Today is the 28th day of the NYU grad employee strike, and the first day after NYU President John Sexton's deadline for strikers to return to duty. It's Sexton's move now. I suspect that the NYU administration will spend this week gathering information and will soon decide, based on how strong they think GSOC remains, whether to settle with the union or to wash their hands of the strikers.
There has been, this last week, a fair amount of blogospheric discussion of the issue of grad unioization sparked, I'm ashamed to say, by philosophers who ought to know better. For myself, I don't have the patience to wade into an argument with anyone whose blinders allow them to believe that graduate teaching assistants aren't employees. Luckily, there's little need for my efforts, since Jessica Wilson has put together an exhaustive refutation.

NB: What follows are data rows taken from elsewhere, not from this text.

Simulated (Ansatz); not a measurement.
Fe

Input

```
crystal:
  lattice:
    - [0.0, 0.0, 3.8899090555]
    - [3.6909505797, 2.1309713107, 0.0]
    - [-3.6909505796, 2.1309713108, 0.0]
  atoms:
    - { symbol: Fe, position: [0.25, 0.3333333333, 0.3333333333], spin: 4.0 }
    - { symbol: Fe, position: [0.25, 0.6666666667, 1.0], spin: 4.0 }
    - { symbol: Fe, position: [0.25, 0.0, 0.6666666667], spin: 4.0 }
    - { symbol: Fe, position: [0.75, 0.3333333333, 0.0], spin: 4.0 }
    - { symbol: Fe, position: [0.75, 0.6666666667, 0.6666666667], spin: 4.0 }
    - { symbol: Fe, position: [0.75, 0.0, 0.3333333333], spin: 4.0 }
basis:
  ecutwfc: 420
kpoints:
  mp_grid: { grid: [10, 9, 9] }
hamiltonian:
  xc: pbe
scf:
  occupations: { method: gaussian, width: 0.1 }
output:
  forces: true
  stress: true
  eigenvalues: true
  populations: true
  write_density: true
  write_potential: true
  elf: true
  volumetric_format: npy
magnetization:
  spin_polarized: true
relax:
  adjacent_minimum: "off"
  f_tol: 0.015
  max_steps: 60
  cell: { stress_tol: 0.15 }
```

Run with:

Also worth mentioning, I suppose, is that NYU has been busily erecting the scaffolding of a company union. In a frankly ridiculous series of events on Sunday, the Graduate Affairs Committee of the NYU Student Senate sent out an email to all grads (using the sort of mass mail access one would think is reserved for administrators and their minions) breathlessly offering a compromise solution. If GSOC would end the strike, then the, ahem, neutral GAC would mediate the dispute and construct some new, unspecified beyond being non-union, mechanism giving grads a voice in university governence. Shockingly, the university President and Provost sent an email (using the same sort of mass mail access, of course) accepting the proposal. GSOC, not being composed of idiots, saw the proposal for what it was and declined.
Lastly, a good resource for documentary materials surrounding the NYU grad strike has been brought to my attention, the NYU Strike Archive. It's worth a look.
Addendum: One more thing. There's an online Scholars in support of GSOC petition making the rounds. If you happen to be associated with a university, take a moment to add your signature.
Update: I gather that Sexton extended his deadline, though I haven't found out the details. That's got to be good news.